The second of Kim's articles from Rhiannon3 is now online on Hidden Hurt, and have immediately made it a 'sticky' as it was referred to so often in the previous forum.
No Contact After Leaving Abuse is the act of cutting off all communication from an abusive person in order to reclaim your life and become a survivor of abuse in the most permanent way. Cutting off all communication means exactly what it says - no conversations, no email, no phone calls, no text messages, no notes, no messages passed via common friends, family or other third parties. In effect, you render the abusive person's tactics useless - an act which ultimately sets you free.

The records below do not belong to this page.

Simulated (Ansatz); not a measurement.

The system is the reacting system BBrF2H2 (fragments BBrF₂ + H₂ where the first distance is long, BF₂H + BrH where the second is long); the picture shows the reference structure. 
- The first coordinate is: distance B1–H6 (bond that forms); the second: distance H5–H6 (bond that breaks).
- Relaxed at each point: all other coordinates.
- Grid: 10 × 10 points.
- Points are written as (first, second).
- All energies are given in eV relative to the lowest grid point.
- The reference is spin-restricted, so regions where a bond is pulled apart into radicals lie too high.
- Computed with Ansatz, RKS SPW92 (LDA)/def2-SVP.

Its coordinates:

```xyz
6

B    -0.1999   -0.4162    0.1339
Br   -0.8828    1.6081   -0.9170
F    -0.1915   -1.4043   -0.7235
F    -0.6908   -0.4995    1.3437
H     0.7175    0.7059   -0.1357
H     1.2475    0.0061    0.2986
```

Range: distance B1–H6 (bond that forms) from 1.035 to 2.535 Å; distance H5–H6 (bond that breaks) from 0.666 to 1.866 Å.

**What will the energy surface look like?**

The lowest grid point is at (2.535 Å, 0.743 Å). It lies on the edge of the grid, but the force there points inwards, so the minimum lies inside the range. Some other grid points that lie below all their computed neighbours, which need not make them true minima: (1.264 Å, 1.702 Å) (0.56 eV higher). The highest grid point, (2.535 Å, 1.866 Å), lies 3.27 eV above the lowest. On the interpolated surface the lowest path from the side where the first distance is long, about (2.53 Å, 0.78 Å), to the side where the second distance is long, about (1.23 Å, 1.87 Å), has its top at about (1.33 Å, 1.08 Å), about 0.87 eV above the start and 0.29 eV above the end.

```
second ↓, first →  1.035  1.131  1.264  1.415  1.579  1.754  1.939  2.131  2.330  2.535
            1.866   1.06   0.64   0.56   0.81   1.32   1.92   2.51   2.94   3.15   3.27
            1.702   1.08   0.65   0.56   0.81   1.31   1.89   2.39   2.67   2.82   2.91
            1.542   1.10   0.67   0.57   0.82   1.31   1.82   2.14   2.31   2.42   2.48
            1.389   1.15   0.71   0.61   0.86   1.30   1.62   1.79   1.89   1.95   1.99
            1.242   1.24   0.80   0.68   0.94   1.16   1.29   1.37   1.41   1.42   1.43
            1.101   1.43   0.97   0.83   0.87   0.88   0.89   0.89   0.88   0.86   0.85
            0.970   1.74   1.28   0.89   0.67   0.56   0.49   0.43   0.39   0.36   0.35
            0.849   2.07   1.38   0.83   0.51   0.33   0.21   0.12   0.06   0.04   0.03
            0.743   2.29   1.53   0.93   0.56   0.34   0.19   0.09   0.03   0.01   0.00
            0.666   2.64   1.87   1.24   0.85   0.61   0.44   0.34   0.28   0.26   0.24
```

The following ways of keeping to No Contact After Leaving abuse have been collected from various members of our long-term message board. These are tactics they have found to work!
Since the whole article was basically put together by contributions from this (and previous) board members, I have included a form at the base of the page for us to continue adding thoughts and experiences along the same theme.
Another great article... and as difficult as it is to break the "betrayal bond," as much as we long for them and would go back in a second for that glorious moment of reconciliation, going cold turkey/no contact is critical to getting to a place of indifference. It took me over two years to get to that place. But, if I'd been in contact, he would have kept me spinning in his game.
He kept me spinning in his game by all the damage he did to me. I stopped contact, but then 3 1/2 years after the break-up he contacted me here! On hidden Hurt! When they are crazy stalkers it doesn't matter what you do. It doesn't matter that you stopped contact for years. They are never done because they have anger issues that run so deep that they will probably stalk you at the first opportunity even if it is 10 or 20 years from now. Which means they have a serious mental illness. But, they are fine as far as they are concerned.
Do you find you can never focus on one task? You keep searching for them online and hate yourself for It? I left my ex of 6 years after constant emotional abuse, then he punched the back of my head three times and started slapping me In under a month, that's why I left....Its so draining and your mind feels like a washing machine, swirling round and round. You don't know what to do with yourself, and everyone thinks your crazy for missing them.